The percussion track has 16 sub‑tracks that all share the same number of steps and tempo/timing of the master track, but you can program them independently for 16 channels of percussive sound over MIDI or eight over CV. This track doesn’t accept any pitch information, tie or slides but you still have Length, Offset, Probability and Step Division.
Pitch Mode
In Pitch Mode you have track controls over Transposition, mono, chord or arpeggiator Playback, Scales and a very useful Add Gate feature. This allows you to switch on steps in Pitch mode without having to switch back to Gate mode.
To dial in a note value you hold the step button. You’ll find space for eight notes for each step, but no matter how hard I tried, I couldn’t seem to add more than the first note using the screen, buttons and knobs. It appears that chords can only be added and then edited by recording them in live. This feels like an oversight, because once the notes are there you can edit all of them, and it appears to me that the same function could just as easily be used to turn on extra notes. Once you have a chord on a step you can also transpose it and dial in some inversions. The CV output always gets the lowest note.

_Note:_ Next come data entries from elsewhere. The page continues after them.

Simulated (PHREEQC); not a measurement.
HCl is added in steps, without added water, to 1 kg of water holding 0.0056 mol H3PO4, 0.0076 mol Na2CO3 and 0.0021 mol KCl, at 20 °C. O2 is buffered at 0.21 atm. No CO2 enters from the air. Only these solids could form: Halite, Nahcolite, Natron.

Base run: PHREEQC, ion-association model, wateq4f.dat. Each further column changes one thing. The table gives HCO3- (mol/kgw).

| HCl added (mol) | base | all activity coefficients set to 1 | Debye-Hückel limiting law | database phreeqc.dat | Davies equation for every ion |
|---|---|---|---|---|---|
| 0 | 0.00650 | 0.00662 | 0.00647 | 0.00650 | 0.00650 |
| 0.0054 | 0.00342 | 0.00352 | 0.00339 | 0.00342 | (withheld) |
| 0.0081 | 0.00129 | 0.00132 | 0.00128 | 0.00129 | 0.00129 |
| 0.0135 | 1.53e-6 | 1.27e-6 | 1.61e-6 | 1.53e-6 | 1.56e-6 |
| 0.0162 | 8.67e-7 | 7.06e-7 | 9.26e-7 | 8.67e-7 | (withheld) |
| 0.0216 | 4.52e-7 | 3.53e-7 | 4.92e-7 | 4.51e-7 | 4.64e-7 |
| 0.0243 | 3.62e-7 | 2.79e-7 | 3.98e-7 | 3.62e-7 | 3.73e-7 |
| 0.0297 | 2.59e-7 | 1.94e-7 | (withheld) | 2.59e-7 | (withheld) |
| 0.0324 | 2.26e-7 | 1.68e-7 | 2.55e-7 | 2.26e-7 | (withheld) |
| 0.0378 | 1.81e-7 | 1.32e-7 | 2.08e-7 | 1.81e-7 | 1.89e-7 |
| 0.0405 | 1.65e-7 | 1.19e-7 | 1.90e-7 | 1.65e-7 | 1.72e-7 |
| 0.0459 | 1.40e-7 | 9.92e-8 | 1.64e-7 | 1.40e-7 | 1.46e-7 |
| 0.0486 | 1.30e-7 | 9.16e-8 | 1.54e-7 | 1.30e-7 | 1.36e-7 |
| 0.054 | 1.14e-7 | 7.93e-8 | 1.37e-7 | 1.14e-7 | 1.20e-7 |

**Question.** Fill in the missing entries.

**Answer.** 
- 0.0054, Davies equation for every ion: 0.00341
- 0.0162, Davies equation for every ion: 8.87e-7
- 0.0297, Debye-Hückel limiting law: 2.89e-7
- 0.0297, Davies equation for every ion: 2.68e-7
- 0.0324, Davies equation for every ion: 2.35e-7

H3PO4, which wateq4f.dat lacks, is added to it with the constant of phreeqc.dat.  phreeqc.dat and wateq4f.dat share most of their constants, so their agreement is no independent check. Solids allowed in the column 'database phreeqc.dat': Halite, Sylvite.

By holding Pitch and pressing the Track button you invoke Keyboard Mode. This turns the bottom three rows into a makeshift piano. From here you can record directly into the track sequencer in real time. There doesn’t appear to be a step‑record function where you tap notes and have them added to the next step, and this feels a strange omission on a hardware sequencer. You can create a sequence ‘offline’ by holding a step and pressing a note in the keyboard layout, which is fine, but it doesn’t quite have the efficiency of conventional step‑recording.
Each step can be set to Mono, Chord or Arpeggiator. Mono and Chord (or polyphonic) are self‑explanatory, but switch it to arpeggiator and something sounds immediately wrong. The arpeggiator is moving so fast it sounds like a gurgle and I haven’t found a way of improving upon it. I have to assume that it should have time divisions and hopefully these will come along in an update because unfortunately at the moment it’s unusable.
Mod Mode
Modulation Mode allows you to set a value for each step that will send out an appropriate voltage from the CV Mod output, and it will send velocity or another Continuous Controller over MIDI. You can specify a linear or exponential curve to govern the rate of change from one modulation value to another from step to step, or have it jump to the next one. You can set a variation amount for randomising the value and a range to hem it in, giving it a nicely varied feel.
A single Mod output is fine for CV but perhaps a bit lacking over MIDI, because you’re most likely to use it for velocity which leaves you with no other modulation possibilities. There’s no facility to add modulation across multiple steps through a knob‑twist during playback. For all its connectivity, the SQ‑64 doesn’t have any CV inputs other than Sync, and it can’t record anything other than notes over MIDI. Creating live modulation data rather than having to enter it per‑step would definitely be a feature request for me.
Loop Mode
This is funky little mode where you can mess about with your sequence and loop either a range or a selection of steps. You can then apply some time multiplication or division (like the arpeggiator should have) and introduce some randomisation over the order of the steps. It works separately from the track so you can do whatever you want without it actually changing the sequence underneath which reappears as soon as you go to another mode. What you do in Loop Mode is also retained individually for each track, letting you return to it in the state you left it. There’s a lot of fun to be had in this mode.
Shift
Under the annoyingly unlatchable (feature request!) Shift button is an adventure playground of performance features and yet more variations. I think perhaps Korg felt it was somewhere you would momentarily dip into but no, I spend a lot of time here once I’ve got some patterns going.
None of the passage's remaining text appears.